ESPN Prepares To Tell 'Full Story' Of Brazil World Cup, Will Spotlight Mexico, Brazil
ESPN's World Cup Coverage
By The Numbers
- 2 – host sets at Clube dos Marimbas used by ESPN and ESPN International.
- 15 – World Cup rosters for English-language TV pundits.
- 25 – cameras at host set location.
- 29 – English-language on-air commentators (hosts, match commentators, analysts, reporters).
- 43 – World Cup matches collectively played by ESPN’s English-language pundits.
- 64 – matches across ESPN, ESPN2 and ABC.
- 80 – Spanish-language on-air commentators covering the World Cup for ESPN Deportes, and ESPN Int'l networks in Mexico, Argentina, Columbia, etc., across TV and audio platforms.

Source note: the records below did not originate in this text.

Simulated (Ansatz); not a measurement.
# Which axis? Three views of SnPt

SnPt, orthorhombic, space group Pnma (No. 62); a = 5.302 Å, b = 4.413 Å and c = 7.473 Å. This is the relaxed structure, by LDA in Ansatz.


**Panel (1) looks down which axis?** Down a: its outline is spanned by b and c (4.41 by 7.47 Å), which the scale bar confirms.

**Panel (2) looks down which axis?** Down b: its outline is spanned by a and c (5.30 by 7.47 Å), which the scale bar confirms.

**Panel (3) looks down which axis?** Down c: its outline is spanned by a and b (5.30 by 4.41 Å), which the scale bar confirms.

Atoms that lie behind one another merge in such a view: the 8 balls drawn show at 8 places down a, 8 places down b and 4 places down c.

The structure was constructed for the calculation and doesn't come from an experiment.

- 290 – original World Cup programming hours across ESPN’s English-language TV networks.
- 300 – approximate number of ESPN (U.S. and int'l) production personnel in country.
- 9,500 – Estimated miles A1 commentator team (Ian Darke and Taylor Twellman and/or Steve McManaman) will travel during the group stage.
- 12,200 – Length (in miles) of fiber cable ESPN is using to move content across different locations in and to Brazil and the U.S.
LONG TIME COMING:ESPN’s preparations for the 2014 World Cup started several years ago. The preparations, which were headed by Exec Senior VP & Exec Producer Jed Drake and his team, included extensive collaboration with colleagues from ESPN Brasil. Guglielmino said that the network’s Brazilian-based subsidiary has been a tremendous help in getting things done, including securing the set location on Rio’s Copacabana Beach. Compared to the 2010 World Cup in South Africa, ESPN's coverage will be more extensive, especially in terms of hours it will produce. There will also be more original content. ESPN Films is producing football-related pieces that will air leading up to the World Cup. “Some of it club-based, some of it is national-team based,” Guglielmino said.
THE OTHER SIDE:While it has been more than 60 years since Brazil last hosted World Cup finals, the build-up of the event has caused both jubilation and chaos in the host nation. During last year’s Confederations Cup, social unrest and protests over stadium construction costs overshadowed on-field performances. Guglielmino, who referred to Brazil as the spiritual home of football, said that the Confederations Cup experience has helped the network prepare for whatever might happen this summer. “We are going down there to really chronicle the World Cup as it happens,” he said. “And we will obviously be ready to cover anything else that happens and to treat that appropriately for our audiences back here in the U.S.” In addition, ESPN will use programs such as Outside The Lines to cover off-field aspects and controversial issues surrounding the tournament.